The words “mesmerising” and “hypnotic” are often scattered about like confetti when describing contemporary dance. In the case of China’s Tao Dance Theatre, they are unusually apt.

Here as part of this year’s Dance Umbrella festival, the company – just eight years old – is offering two minimalist pieces: the first a UK premiere, the second a world premiere, and both of them part of TDT artistic director Tao Ye’s ongoing, enumerated exploration into the nature of movement.

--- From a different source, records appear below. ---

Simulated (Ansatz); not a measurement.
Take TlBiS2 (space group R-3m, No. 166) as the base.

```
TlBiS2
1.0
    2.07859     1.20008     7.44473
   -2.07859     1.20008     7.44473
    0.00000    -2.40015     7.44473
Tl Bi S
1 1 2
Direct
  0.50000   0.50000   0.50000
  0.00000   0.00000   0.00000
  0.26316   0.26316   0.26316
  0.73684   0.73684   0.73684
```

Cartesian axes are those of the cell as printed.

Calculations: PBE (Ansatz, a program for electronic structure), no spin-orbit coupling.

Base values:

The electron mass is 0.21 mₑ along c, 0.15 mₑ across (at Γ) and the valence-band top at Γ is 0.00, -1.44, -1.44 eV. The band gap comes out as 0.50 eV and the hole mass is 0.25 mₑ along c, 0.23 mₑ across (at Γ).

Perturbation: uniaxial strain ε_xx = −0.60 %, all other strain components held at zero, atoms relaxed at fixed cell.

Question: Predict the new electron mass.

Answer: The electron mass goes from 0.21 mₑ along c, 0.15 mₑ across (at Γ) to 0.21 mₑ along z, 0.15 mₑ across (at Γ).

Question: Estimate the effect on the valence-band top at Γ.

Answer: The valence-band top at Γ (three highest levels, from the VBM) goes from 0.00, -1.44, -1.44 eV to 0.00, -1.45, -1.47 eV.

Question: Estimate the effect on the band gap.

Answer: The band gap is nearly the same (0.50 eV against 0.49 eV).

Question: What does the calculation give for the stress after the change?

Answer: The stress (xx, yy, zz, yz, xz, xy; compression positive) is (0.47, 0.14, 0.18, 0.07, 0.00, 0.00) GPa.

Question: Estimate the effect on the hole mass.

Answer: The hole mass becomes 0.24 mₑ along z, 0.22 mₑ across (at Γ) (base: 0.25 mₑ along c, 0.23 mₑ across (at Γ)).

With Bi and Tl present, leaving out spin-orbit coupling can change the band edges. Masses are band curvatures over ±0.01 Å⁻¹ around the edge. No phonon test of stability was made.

6 (for six dancers – you get the idea) begins with a stage almost entirely obscured by smoke. A single, bowed note sounds continuously, and overhead shafts of light come and go, like the sun repeatedly trying and not quite managing to penetrate clouds.
Through the gloom, you can intermittently make what at first looks almost like a strange, single organism, more or less rooted to the spot, but pulsating backwards and forwards and from side to side. As Xiao He’s atmospheric score builds, and the murk lifts just slightly, you confirm that this is Tao’s sextet of dancers, clad in black, ankle-length elasticated dress-like costumes, standing in a row diagonally to the audience, and repeating ad infinitum a fixed but fluid sequence of movements.
Rippling their hips and torsos, rolling their heads from side to side, arching back and craning forward, these astonishingly fit, resilient and consistent dancers could be trees in the wind, anemones in a current of water, or something out of this world, an undefinability that is very much the point of the exercise.

Tao’s lofty mission is to encourage the audience to strip away all preconceptions, observe movement unencumbered by meaning, “and finally begin to walk into the unknown”. And, although I admittedly never quite forgot I was in norf London, and 40 minutes or so proves quite a long time to watch repeats of the same 10-second pattern (albeit with several variations as the piece progresses), 6 does have a genuinely trance-like quality to it.

Half the earlier piece’s length, 7 is a kind of yin to 6’s yang. Executing identical motions to before, the now seven dancers are here clad in white versions of 6’s costumes, the stage is brightly lit, and the only sound is now a steady hum coming from the dancers and picked up by wafer-thin microphones dangling above them.
Quite early on, as this vocalising builds, there is a minute or two of polyphonic eeriness reminiscent of Legeti’s Requiem (which three times accompanies the appearance of the monolith in Kubrick’s 2001). Otherwise, beyond this contrast for contrast’s sake, it is hard to see what 7 brings to the table, and it is definitely its pre-interval predecessor that makes the more lasting impression.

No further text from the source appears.